Although they never sold as many records or made it quite as big as their friends in the Stones and the Who, the Yardbirds made every bit as lasting an impact on the music world. Even though this band originally made its mark during the Sixties, their influence would last well into the Seventies and beyond. It continues to be felt today. Most notably, the Yardbirds served as the launch pad for the careers of three of the best rock guitarists ever in Eric Clapton, Jeff Beck, and Jimmy Page.
The Story Of The Yardbirds is a one-hour documentary chronicling the band's history in interviews with both lesser-known members like Chris Dreja, Paul Samwell Smith, and Jim McCarty as well as the more famous alumni like Clapton, Beck, and Page.

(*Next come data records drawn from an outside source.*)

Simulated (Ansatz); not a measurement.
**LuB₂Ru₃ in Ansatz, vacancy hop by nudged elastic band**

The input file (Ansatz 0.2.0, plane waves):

But what really makes this DVD a must-get are the rarely seen live performances. For starters, the extras include a 1967 German television broadcast (from a show called "Beat Beat Beat") where a young Jimmy Page is seen performing on songs like "Shapes Of Things," "Happenings Ten Years Time Ago," and "Over Under Sideways Down." For the finale of "I'm A Man," Page gives us a preview of the Led Zeppelin to come by whipping out his violin bow. Elsewhere in the film, Page is seen with the bow again on a pre-Zeppelin version of "Dazed And Confused."
Earlier on, there is also plenty of live footage with both Clapton ("I Wish You Would") and Beck ("Still I'm Sad," "Heart Full Of Soul," "Train Kept A Rollin'," and more). The Beck footage is especially fun to watch for everything from the Go-Go dancers behind him to Beck destroying his guitar Pete Townshend style during a scene from the film Blow-up (which Beck himself describes as "crap…we were supposed to be the Who").
The footage from Blow-up is also one of the two rare pieces of film where you get to see the version of the Yardbirds with both Beck and Page on guitar (the other is a version of "Happenings Ten Years Time Ago" from 1966). In an interview, Page describes how he originally joined the Yardbirds to fill the shoes of departing bassist Paul Samwell Smith, but ended up playing guitar anyway. In another interview, Beck explains that sharing the guitarists slot with Page was one of the reasons he ended up leaving ("I wanted to be it," he says).
The rest of the live footage, even though filmed in the grainy sort of black and white of the Sixties, is equally great stuff. In one such scene, lead vocalist Keith Relf looks eerily like Brian Jones while performing "Heart Full Of Soul." Relf would later die in a tragic accident in 1976.
Although most of the Yardbirds story is already well known to music fans, it's still interesting to hear it re-told here from the "birds mouth" so to speak. Band members recall, for example, how Eric Clapton left the band shortly after they released the single "For Your Love," saying that Clapton wanted to do blues covers rather than make hit records. There are also interviews with former producers like Mickie Most, and managers like Peter Grant (who would later famously manage Led Zeppelin). Other interesting tidbits include how Jeff Beck got the guitar to sound like a sitar for "Over Under Sideways Down."
This is great stuff all the way around, but be forewarned. It is probably only for diehard fans of rock history, of the band itself, or of the famous guitarists the Yardbirds produced. The live footage is often stunning, just for the fact that any of it actually survived. But the sound and picture aren't always great simply because they are so dated. Otherwise, The Story Of The Yardbirds comes highly recommended.